The city of Galveston at the end of the 19th century was a booming metropolis with a population of 38,000. Its position on the natural harbor of Galveston Bay along the Gulf of Mexico made it the center of trade in the state of Texas.
The Galveston Hurricane of 1900 made landfall on September 8, 1900. The hurricane washed over the entire island. The surge knocked buildings off their foundations, and the surf pounded them to pieces. Over 3,600 homes were destroyed, and a wall of debris faced the ocean.
Rescuers from Houston found a city destroyed. Eight thousand people had lost their lives, a fifth of the island's population. More people were killed in this single storm than in more than three hundred hurricanes that have struck the United States since, combined, as of 2005.

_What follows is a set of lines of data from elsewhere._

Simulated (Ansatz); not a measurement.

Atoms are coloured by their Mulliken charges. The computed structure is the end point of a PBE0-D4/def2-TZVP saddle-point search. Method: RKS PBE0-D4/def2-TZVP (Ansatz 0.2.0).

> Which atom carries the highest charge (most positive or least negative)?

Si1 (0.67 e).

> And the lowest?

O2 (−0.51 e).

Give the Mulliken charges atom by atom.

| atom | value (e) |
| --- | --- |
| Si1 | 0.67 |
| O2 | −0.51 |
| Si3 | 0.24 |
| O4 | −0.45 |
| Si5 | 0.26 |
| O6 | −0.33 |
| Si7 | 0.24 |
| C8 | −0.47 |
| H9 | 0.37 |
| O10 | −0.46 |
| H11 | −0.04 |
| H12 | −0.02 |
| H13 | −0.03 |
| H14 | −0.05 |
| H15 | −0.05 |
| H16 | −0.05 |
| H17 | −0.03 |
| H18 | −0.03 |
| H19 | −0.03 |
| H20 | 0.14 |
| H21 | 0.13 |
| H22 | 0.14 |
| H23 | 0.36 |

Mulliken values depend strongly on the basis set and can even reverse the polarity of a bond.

Survivors set up temporary shelters in surplus US Army tents along the shore. Others constructed "storm lumber" homes, using salvageable material from the debris to build shelter.
By September 12, the first post-storm mail was received at Galveston. The next day, basic water service was restored, and Western Union began providing minimal telegraph service. Within three weeks, cotton was again being shipped out of the port.
Prior to the Hurricane of 1900, Galveston was known as "the New York of the South." Only the nation's wealthiest were allowed to live there. Many people say that had it not been for the hurricane, Galveston would today be one of the nation's largest and most beautiful cities. However, development shifted to Houston, which was enjoying the benefits of the oil boom. The dredging of the Houston Ship Channel ended Galveston's hopes of returning to its former position as a major industrial center.
To prevent future storms from causing destruction like that of the 1900 hurricane, many improvements to the island were made. The first three miles of the 17 foot high Galveston Seawall were built beginning in 1902. An all-weather bridge was constructed to the mainland to replace the ones destroyed in the storm.
The most dramatic effort to protect the city was using sand to raise the city of Galveston by as much as 17 feet above its previous elevation. Over 2,100 buildings were raised in the process.
In 1915, a similar storm struck Galveston. Sadly, 275 people lost their lives.
Today Galveston is considered the playground of Houston. Homes and other buildings that survived the hurricane have been preserved. The seawall has since extended to ten miles, and hotels and tourist attractions have been built along its length.